Then after the corporate raiders of the 80’s, portrayals of Ceasar changed to the typical sort of megalomanical asshole out of Fortune magazine.

This is so well said. Adding to those ideas the notions of hair styles and other betrayals of the era of production, including production techniques of lighting, editing, and other more technical fads, movies and TV are much easier to date for their zeitgeist influences.

That’s why even the most scholarly and well-meaning of histories are fallible in terms of any “grand view” of the people, times, events and even those peripheral things like “world view attitudes” of the occupants of the era in question.

That’s one of the main reasons that discussion of past periods – in terms of their morality, correctness and similar value judgments – reflect more of the biases of the current day. Unfortunately we are all guilty in one way or another of those biases and will continue to be. It ties in with the frailties and limitations of a roughly 100-year lifespan. We like to think we’re capable of understanding things. We just are not.

I sure am glad you’re capable of understanding that and taking a grand view, there.

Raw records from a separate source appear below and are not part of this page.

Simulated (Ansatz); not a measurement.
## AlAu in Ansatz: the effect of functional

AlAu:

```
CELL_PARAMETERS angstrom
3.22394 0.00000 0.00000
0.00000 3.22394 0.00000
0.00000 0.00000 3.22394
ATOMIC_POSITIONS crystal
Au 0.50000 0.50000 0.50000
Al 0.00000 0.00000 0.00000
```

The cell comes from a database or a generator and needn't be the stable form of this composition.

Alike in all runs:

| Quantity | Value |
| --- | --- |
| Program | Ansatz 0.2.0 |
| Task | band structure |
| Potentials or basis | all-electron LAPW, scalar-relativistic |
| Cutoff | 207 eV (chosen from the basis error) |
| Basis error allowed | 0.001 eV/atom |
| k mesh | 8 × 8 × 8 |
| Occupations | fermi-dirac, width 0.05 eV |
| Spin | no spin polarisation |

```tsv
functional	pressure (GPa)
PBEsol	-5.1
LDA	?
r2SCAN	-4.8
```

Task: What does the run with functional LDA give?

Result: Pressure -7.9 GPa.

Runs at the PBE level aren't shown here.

I’ve seen a lot of movies about King Arthur, but I always picture him as looking like Clive Owen.

Sir Galahad is a blank to me though, even though I enjoyed Richard Gere in the role.

It’s funny what sticks in our heads.

Why, thank you. Every now and then I have a moment of clarity. It usually fades when the sun comes up.

There’s an old Gahan Wilson single-frame cartoon where this old guy is in a library studying by candlelight and surrounded my a desk full of big books. He faces straight at you and says something like, “By Jove, for a moment there it all made sense.”

That sort of thing…

Robbie Coltrane as Samuel Johnson.

Great posts, both of you.

It’s so true that we project our own worldview onto past events and are unaware of our own biases. We’re like fish, who, surrounded by water, don’t know that they’re wet. It’s kind of amazing how that basic fact can stand out when you watch, say, Elizabeth Taylor play Cleopatra, and you remind yourself that once upon a time, that movie didn’t look dated. Some day, people will look at Russel Crowe in Gladiator, and instead of thinking “that looks and feels like ancient Rome”, they’ll think “that looks and feels like the year 2000”.

It’s a great point, too, that this also applies to any scholarly article. For instance, we can now see that at around the time of Caesar, there’s something of a cultural revolution going on among the younger generation in Rome. You have a crowd of youngsters who reject their parents’ values, wear goatees and dress provocatively, and who are sexually liberated and live for the moment. They write raunchy poetry and give the finger to the establishment. We can compare this to the beatniks, the hippies or the punks. For us, this kind of thing is obvious, and it’s certainly the kind of thing we might expect to see in a society where old values are breaking down and there is a time of crisis. We also identify with it. The thing is, though, that only since after the Roaring Twenties did historians really begin to have something to compare this to. Earlier historians, or more conservative historians, might not notice it at all, or write it off as “decline”, “hedonism” or “immorality”.

(Later, of course, there’s the backlash. For instance, Augustus tries to legislate sexual morality. But anyway.)

Then, a hundred years from now, new historians will look at the era and say “boy, how did the historians of the early 21th century not see trend X”, or “how were they so wrong about trend Y, which obviously looks like our trend Z”?

There’s also the matter of how, as time goes by, the glory remains, but the mass murder seems to fade. How different is an Alexander or Caesar really from a Hitler?

Also, how the history is written by winners. And by a small upper class of an in-group, and never the women, the slaves, the poor and the foreigners. Etc.

At the same time, though, having said all that (because I don’t know when to shut up), human nature doesn’t seem to change. Reading history, I’m always struck by the two opposite realizations of “wow, these people are very different from us and live in an alien world”, and “wow, these people are really very much like us, and I recognize this”.

Due to my not being particularly British yet having watched a lot of Doctor Who, Ian McNeice is who I see when someone says “Churchill.”